E.M. Fredric February 11, 2011 at 06:13 PM
"The family restaurant is not what it was, and Studio City is not just a family area." has made for misguided playground fodder as opposed to reading what was written. Don't know you, Jack but didn't find anything bitter or off about your piece. Reminds me of the story game. Whisper a short story into the person's ear next to you in a circle and let it pass on. The tale can go from: The dog was hungry! to... The rabid dogs viciously tore up Mrs. White's cat! Thanks for the history lessons.
Jack McGrath February 12, 2011 at 07:41 AM
Mr. Berry Drive: Or should I call you Mr. Wimp? Why not use your real family name instead of your phony Berry Drive? No guts, no glory. I am not paid to be a shill for new restaurants in Studio City. I have mentioned Du Pars more than once. It has been here since 1948, so it must be doing something very right. Understanding history helps us understand today and maybe tomorrow. There are lots of SC residents who appreciate my column and my historical comments. Very few people who have contacted me knew there was a deli where Art's Deli is now located. The same for House of Murphy. When you comment next week on my column, please tell us who you are? I can hardly wait to know.
Skraeling September 07, 2011 at 04:20 AM
My part of Studio City is most certainly NOT a family area I would choose for my family. It was...now it resembles more an urban area, but without the infrastructure like adequate parking, clean and updated grocery stores that are not overcrowded and dirty or simply overpriced (Gelson's). You might call it curmudgeonlike but the writer is correct. Studio City is simply not the place it was once. Other areas seem to have been able to handle growth smartly. When Joel Wachs left office, Studio City was ripe for developers and it has continued. I feel sad when I see the empty stores along Ventura and Laurel Cyn, and the proliferation of Thai massage places, and burger joints, and the uncontrolled speeding and reckless driving on Moorpark and Ventura makes it dangerous for kids. ...if this is what you call family area...your family ideas are not mine...by the way, Carpenter Ave school is not a sign of anything superior other than parental involvement.
Jack McGrath September 07, 2011 at 01:43 PM
Are we still talking about restaurants in Studio City? This issue goes back to my article in February. Here we go again with my namesake, "Jack", who is stuck in the Joel Wach's time warp. I am moving from the Studio City area (Valley Village) at the end of the month. My wife and I are fufilling our dream to live at the beach. We have bought a new townhome in Port Hueneme, 52 miles north of Studio City. Not to run away from so called "dirty Studio City", but to be at the beautuful Pacific Ocean. But back to "Jack", the man without a family name. First Carpenter Ave Charter School is one of the best because of leadership. Leadership from the parents, Principal Joe Martinez, and the teachers. Parents want the best for their kids, and they get it at Carpenter. Does the complainer "Jack" know that the Studio City Improvement Association pays a full time person, who cleans Ventura Blvd. from Whitsett Ave. east to Carpenter every day? All the property owners pay for this as part of their yearly improvement assessment. Regarding restaurants, they come and go. Art's deli has been in Studio City forr 54 years, DuPar's over 60 years. Restaurants react to market forces. Why does Studio City have more than 13 sushi restaurants- because the public loves Sushi. If "Jack" thinks Studio City is such a bad place, pick up your suitcase and move. Homes still sell for a premium south of the blvd. and retail rents are sky high.

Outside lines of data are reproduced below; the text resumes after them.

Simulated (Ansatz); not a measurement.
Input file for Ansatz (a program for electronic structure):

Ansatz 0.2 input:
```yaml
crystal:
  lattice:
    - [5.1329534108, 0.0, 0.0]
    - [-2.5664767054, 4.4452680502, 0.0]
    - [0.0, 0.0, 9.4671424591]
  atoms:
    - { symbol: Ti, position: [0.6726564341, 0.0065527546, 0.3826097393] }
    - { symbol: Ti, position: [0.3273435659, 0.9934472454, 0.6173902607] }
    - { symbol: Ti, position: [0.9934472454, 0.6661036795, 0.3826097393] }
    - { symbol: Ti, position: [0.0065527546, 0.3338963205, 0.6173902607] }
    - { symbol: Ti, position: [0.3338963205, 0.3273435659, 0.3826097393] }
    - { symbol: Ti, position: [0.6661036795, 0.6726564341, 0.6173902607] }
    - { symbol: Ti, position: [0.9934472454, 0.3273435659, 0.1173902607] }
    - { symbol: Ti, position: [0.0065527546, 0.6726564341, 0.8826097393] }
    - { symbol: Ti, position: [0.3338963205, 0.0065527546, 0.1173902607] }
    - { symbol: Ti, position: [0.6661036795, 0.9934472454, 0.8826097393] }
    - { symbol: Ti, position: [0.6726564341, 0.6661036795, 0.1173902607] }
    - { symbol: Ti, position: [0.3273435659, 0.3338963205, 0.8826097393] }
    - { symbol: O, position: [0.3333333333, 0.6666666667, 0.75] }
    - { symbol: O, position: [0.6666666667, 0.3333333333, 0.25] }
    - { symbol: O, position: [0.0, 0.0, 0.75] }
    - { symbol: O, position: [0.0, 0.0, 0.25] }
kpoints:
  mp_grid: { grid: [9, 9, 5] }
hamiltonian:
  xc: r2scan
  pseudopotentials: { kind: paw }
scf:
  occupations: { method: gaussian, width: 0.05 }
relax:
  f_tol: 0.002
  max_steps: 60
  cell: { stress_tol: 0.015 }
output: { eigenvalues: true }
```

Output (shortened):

Skraeling September 07, 2011 at 06:30 PM
I suspect I have lived in Studio City far longer than you, and, yes, except for other obligations, I would leave Studio City, as it is not the place it once was. Glad to hear about the person cleaning Ventura Blvd...from all appearances, it could use a few others but I notice the growing numbers of vacancies and wonder how long an improvement assessment will be maintained. As for Carpenter School, I have given over 25,000 dollars over a period of 15 years..and have bought entire tables for their fund raising...don't lecture me about community involvement! My family name is none of your business, and i wonder why you are being such a putz since you began this thread. Any one who has lived in Studio City for any length of time, if they are honest, would see, WITHOUT A DOUBT, that this area, immediately North of Ventura and one block south, has declined in many ways as a strictly residential area. Developers of large apt and condo complexes have had a field day since Wendy Gruel and now her successor came upon the scene. Since this is your column, you should stick to deciding what is a family restaurant and what isn't...I didn't come here to insult you, why are you trying to insult someone you don't know? I don't see you doing much to actually improve the area, in fact, you are leaving....chill out..
Jack McGrath September 07, 2011 at 07:22 PM
From now on- I only respond to people who have a family name. This is not a column for Cher, Madonna, Dion, Elvis or Jack. Your deserve no response.
Skraeling September 07, 2011 at 07:43 PM
But, you just did. Grow up.
Lemora Martin July 03, 2012 at 06:39 AM
You didn't mention Dupar's, opened in 1949, and still going! I first dined there in a high chair, and most recently with my 94 year old dad. It's the only place in the Valley where you can get Welsh Rarebit. In the early '50's, there were slightly seedy, ersatz "log cabins" for rent in the area just southwest of the Dupar's parking lot, where the mini-mall, including Trader Joe's, now stands. I don't remember a House Of Murphy on that site in, say, 1953, just the cabins. The Tahitian, a Tiki Restaurant, was just east of Dupar's on Ventura. I'm also surprised you don't mention The Wild Goose on Ventura. That building still stands. On the southeast corner of Ventura and Laurel Canyon was Herbert's drive-in, complete with car hops. Mickey Rooney mentions going there with Judy Garland (in the late forties/early fifties) after work. Currie's ice cream parlor was directly across the street from the Studio City Theatre. The Moskva Cliff restaurant was one of Marlon Brando's favorites. Recently, I was saddened to see the decline of the once-beautiful neighborhood known as Eucalyptus Grove, bordered by Moorpark , Laurel Canyon, the L.A. River and Radford. The houses look run down and the eucalyptus trees are gone. Kiddieland was not where Von's is. A miniature golf course was. It was torn down in the late fifties when Food Giant was the brand new market that first occupied the current Von's building. Kiddieland was on Ventura, about where Draper's and Damon's is now.
Betsy Cutter November 27, 2012 at 01:40 PM
I grew up on Cantura St which runs parallel to Ventura. There was a little hole-in-the-wall pizza place called Gallo's Pizza that had the best meatball subs I ever tasted, then or now. Steve Gallo saved enough money to open his own little Italian place in the late 60s and the food was still pretty good. I remember my dad giving us money and sending us out the back gate, across the alley and onto Ventura to get meatball subs. We ate at Moskva Cliff once as I remember, and of course DuPar's and Thrifty (oh, those fries!). Times change. When I was a child in the 60s, we could walk pretty much anywhere we wanted and not worry about our safety. Today I'm not so sure. I am also a proud alum of Carpenter (class of '65, with your sisters) and Walter Reed (class of '68). Great article.